In early November, 50 Georgian opposition MPs addressed NATO and EU member states calling for a unified stance against Russia’s plan to establish a permanent naval base in the breakaway Georgian region of Abkhazia, reads the BBC article by Rayhan Demytrie, Paul Brown and Joshua Cheetham.
The article highlights that the Kremlin’s plans have raised fears that the base could drag EU-hopeful Georgia into Russia’s war in Ukraine and harm Tbilisi’s own plans for a port on the Black Sea.

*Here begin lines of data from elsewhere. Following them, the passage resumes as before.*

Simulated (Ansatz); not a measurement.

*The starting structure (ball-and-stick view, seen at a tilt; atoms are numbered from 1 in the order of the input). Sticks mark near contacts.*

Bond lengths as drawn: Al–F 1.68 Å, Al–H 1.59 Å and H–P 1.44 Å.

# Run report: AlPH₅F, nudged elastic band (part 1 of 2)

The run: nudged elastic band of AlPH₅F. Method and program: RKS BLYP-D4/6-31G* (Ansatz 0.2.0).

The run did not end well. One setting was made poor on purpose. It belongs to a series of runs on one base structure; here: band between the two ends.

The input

“We unanimously and firmly condemn Russia’s occupation, militarisation and other actions aimed at annexation of the occupied regions of Georgia, a new expression of which is the opening of a permanent Russian naval base in Ochamchire port,” read the MPs’ statement.
Weeks earlier Abkhazia’s de facto leader, Aslan Bzhania, had confirmed an agreement had been signed with the Kremlin on a permanent naval base in the Black Sea port of Ochamchire.
Abkhazia is internationally recognized as part of Georgia, but it has been under the control of Russian and separatist forces since the 1990s.
Georgia’s foreign ministry has condemned Russia’s plan as “a gross violation of the sovereignty and territorial integrity of Georgia”. However, authorities in Tbilisi have played down the significance of the permanent naval base, describing it as not an imminent threat.
“Even if they start constructing the base in Ochamchire, it will take them at least three years,” Nikoloz Samkharadze, the head of Georgia’s Foreign Relations Committee told the BBC. “We are concentrated on imminent threats, not threats that might come in the future.”
He says the government is more focused on Georgian citizens being killed or kidnapped by Russian forces near the line of occupation that separates Georgia from its breakaway territories of Abkhazia and South Ossetia.
“We do not observe any moves to start construction in Ochamchire.”
BBC Newsnight and BBC Verify have analyzed satellite imagery that indicates new dredging and construction work at the port, since Russia’s full-scale invasion of Ukraine in February 2022.
Ukraine’s intelligence agency claims the work is to enable military vessels from Russia’s Black Sea Fleet to use Ochamchire as a safe harbor.
If Russia were to use Ochamchire to attack Ukraine or if Ukraine chose to target Russian naval boats there, then Georgia would become party to the war, says Natia Seskuria of the Royal United Services Institute.
“If Putin needs Georgia to be involved or in some ways be dragged in this war, he will do it if it’s in his interests and he has all the capabilities to put pressure on Georgia, unfortunately,” she said.
“Not only does that play into Georgian fears of being sucked into the war, but there are concerns that Tbilisi’s own plans for a mega-infrastructure project on the Black Sea coast could be impeded.
“A deep sea port in Anaklia is the nearest Georgian town to Russian-controlled Abkhazia.
The Anaklia project is seen as vital for boosting commerce along the so-called Middle Corridor, the fastest route to deliver cargo between Asia and Europe.
The route avoids using Russia as a land conduit, and the World Bank has estimated that it could halve travel times and triple trade volumes by 2030,” reads the article.